Applying these principles, the Court sided in favor of the guarantor.  The court noted that the lease addendum materially modified the underlying lease obligations and increased the guarantor’s fiscal risk. In addition, the guaranty was silent on whether it applied to material lease modifications.  Because of this, the court found that the guarantor’s consent to the lease changes was required in order to bind the guarantor to the changes.

Since the guarantor never gave her express consent to the lease changes (broadening the leased premises from two office suites to 5; tripling the monthly rent), she was immunized from further guaranty obligations once the corporate tenant and office landlord signed the lease addendum.

The Court also rejected the office lessor’s attempt to fasten liability to the guarantor under a piercing the corporate veil/alter-ego theory.  Since the plaintiff didn’t sue to pierce the corporate veil (such as under an alter-ego theory), the Court found that the guarantor’s execution of the lease addendum as an agent of the corporate tenant didn’t bind the defendant personally to the corporation’s lease obligations. (¶¶ 72-77).

Afterwords:

Stonegate provides a thorough analysis of the contours of a commercial lease guarantor’s liability.  While a guaranty is construed as written under black-letter contract law principles, if the guarantor’s principal (here, the corporate tenant) changes the underlying lease obligation so that the guarantor’s original risk is increased, the change in lease term will not be binding on the guarantor.  This is so even where the corporate agent who agreed to the material lease amendment is the lease guarantor.

Stipulation In Earlier Case Subjects LLC Member to Unjust Enrichment and Constructive Trust Judgment in Check Cashing Dispute – IL 1st Dist.

In a densely fact-packed case that contains an exhausting procedural history, the First District recently provided guidance on the chief elements of the equitable unjust enrichment and constructive trust remedies.

National Union v. DiMucci’s (2015 IL App (1st) 122725) back story centers around an anchor commercial tenant’s (Montgomery Ward) bankruptcy filing and its corporate landlord’s allowed claim for about $640K in defaulted lease payments.  In the bankruptcy case, the landlord assigned its approved claim by written stipulation to its lender whom it owed approximately $16M under a defaulted development loan.

The bankruptcy court paid $640K to the landlord who, instead of assigning it to the lender, pocketed the check.  The lender’s insurer then filed a state court action against the landlord’s officer (who deposited the funds in his personal account) to recover the $640K paid to the landlord in the Montgomery Ward bankruptcy.  After the trial court granted summary judgment for the plaintiff on its unjust enrichment and constructive trust counts, the defendant appealed.

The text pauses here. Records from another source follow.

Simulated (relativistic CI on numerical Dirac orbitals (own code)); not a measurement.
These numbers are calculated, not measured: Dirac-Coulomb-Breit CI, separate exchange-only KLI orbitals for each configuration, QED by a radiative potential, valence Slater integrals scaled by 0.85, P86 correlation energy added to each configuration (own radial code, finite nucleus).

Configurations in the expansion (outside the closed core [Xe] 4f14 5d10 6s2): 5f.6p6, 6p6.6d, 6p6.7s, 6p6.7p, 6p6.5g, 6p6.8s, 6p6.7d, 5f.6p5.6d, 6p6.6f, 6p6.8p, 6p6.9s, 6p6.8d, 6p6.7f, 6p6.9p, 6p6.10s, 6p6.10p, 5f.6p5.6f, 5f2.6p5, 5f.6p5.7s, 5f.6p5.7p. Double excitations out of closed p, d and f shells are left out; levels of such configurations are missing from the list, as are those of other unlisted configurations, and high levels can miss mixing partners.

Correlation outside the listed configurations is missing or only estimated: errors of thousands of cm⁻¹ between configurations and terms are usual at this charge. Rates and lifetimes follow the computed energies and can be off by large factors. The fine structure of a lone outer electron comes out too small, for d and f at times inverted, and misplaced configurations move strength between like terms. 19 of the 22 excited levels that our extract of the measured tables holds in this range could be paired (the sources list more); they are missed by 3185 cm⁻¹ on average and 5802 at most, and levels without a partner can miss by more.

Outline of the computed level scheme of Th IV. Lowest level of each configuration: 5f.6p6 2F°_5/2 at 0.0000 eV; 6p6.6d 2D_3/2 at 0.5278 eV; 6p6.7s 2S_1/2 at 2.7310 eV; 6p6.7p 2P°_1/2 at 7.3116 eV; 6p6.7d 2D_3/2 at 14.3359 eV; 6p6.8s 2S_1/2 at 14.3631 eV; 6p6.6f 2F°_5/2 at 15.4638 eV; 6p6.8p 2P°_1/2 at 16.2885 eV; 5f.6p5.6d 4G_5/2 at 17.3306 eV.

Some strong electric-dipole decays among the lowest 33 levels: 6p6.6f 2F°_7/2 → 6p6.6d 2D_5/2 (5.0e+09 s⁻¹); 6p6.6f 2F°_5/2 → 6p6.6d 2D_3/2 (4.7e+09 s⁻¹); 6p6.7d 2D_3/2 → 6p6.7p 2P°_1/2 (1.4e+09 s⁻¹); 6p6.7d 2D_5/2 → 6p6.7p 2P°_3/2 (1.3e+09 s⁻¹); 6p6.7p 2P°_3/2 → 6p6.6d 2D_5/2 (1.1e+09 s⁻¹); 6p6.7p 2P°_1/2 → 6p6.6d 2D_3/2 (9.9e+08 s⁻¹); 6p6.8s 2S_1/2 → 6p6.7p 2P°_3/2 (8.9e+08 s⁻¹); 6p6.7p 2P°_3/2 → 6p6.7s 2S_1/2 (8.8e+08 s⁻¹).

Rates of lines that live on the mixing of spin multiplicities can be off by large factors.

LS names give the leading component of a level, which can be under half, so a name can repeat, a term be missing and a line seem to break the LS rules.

Affirming the trial court’s judgment for the plaintiff, the First District first focused on the importance of the stipulation signed by the landlord in the prior bankruptcy case. The court rejected the landlord’s argument that his attorney in the bankruptcy case lacked authority to stipulate that the landlord would assign its $640K claim to the plaintiff’s insured (the lender). 

A stipulation is considered a judicial admission that cannot be contradicted by a party.  But it is only considered a judicial admission in the case in which it’s filed.  In a later case, the earlier stipulation is an evidentiary admission that can be explained away.

The law is also clear that a party is normally bound by his attorney’s entry into a stipulation on the party’s behalf. This holds true even where the attorney makes a mistake or is negligent.  Where an attorney lacks a client’s express authority, a client is still bound by his attorney’s conduct where the client fails to promptly seek relief from the stipulation. To undo a stipulation entered into by its attorney, a party must make a clear showing that the stipulated matter was untrue. Since the landlord failed to meet this elevated burden of invalidating the stipulation, the court held the landlord to the terms of the stipulation and ruled that it should have turned over the $640K to the plaintiff.

Unjust Enrichment and LLC Act

Next, the court examined the plaintiff’s unjust enrichment count. Unjust enrichment requires a plaintiff to show a defendant retained a benefit to plaintiff’s detriment and that the retention of the benefit violates basic principles of fairness. Where an unjust enrichment claim is based on a benefit being conferred on a defendant by an intermediary (here, the bankruptcy agent responsible for paying claims), the plaintiff must show (1) the benefit should have been given to the plaintiff but was mistakenly given to the defendant, (2) the defendant obtained the benefit from the third party via wrongful conduct, or (3) where plaintiff has a better claim to the benefit than does the defendant. (¶ 67)

Scenario (1) – benefit mistakenly given to defendant – clearly applied here. The bankruptcy court agent paid the landlord’s agent by mistake when the payment should have gone to the plaintiff pursuant to the stipulation.

The court also rejected defendant’s claim that he wasn’t liable under the Illinois LLC Act which immunizes LLC members from company obligations.  805 ILCS 180/10-10.  However, since plaintiff sued the defendant in his individual capacity for his own wrongful conduct (depositing a check in his personal account), the LLC Act didn’t protect the defendant from unjust enrichment liability.

Constructive Trust

The First District then affirmed the trial court’s imposition of a constructive trust on the $640K check.  A constructive trust is an equitable remedy applied to correct unjust enrichment. A constructive trust is generally created where there is fraudulent conduct by a defendant, a breach of fiduciary duty or when duress, coercion or mistake is present. While a defendant’s wrongful conduct is usually required for a court to impose a constructive trust, this isn’t always so. The key inquiry is whether it is unfair to allow a party to retain possession of property – regardless of whether the party has possession based on wrongful conduct or by mistake.

Here, the defendant failed to offer any evidence other than his own affidavit to dispute the fact that he wrongfully deposited funds that should have gone to the plaintiff; the court noting that under Supreme Court Rule 191, self-serving and conclusory affidavits aren’t enough to defeat summary judgment. (¶¶ 75-77)

Take-aways:

This case offers a useful synopsis of two fairly common equitable remedies – unjust enrichment and the constructive trust device – in a complex fact pattern involving multiple parties and diffuse legal proceedings.

The case makes clear that a party will be bound by his attorney’s conduct in signing a stipulation on the party’s behalf and that if a litigant wishes to nullify unauthorized attorney conduct, he carries a heavy burden of proof.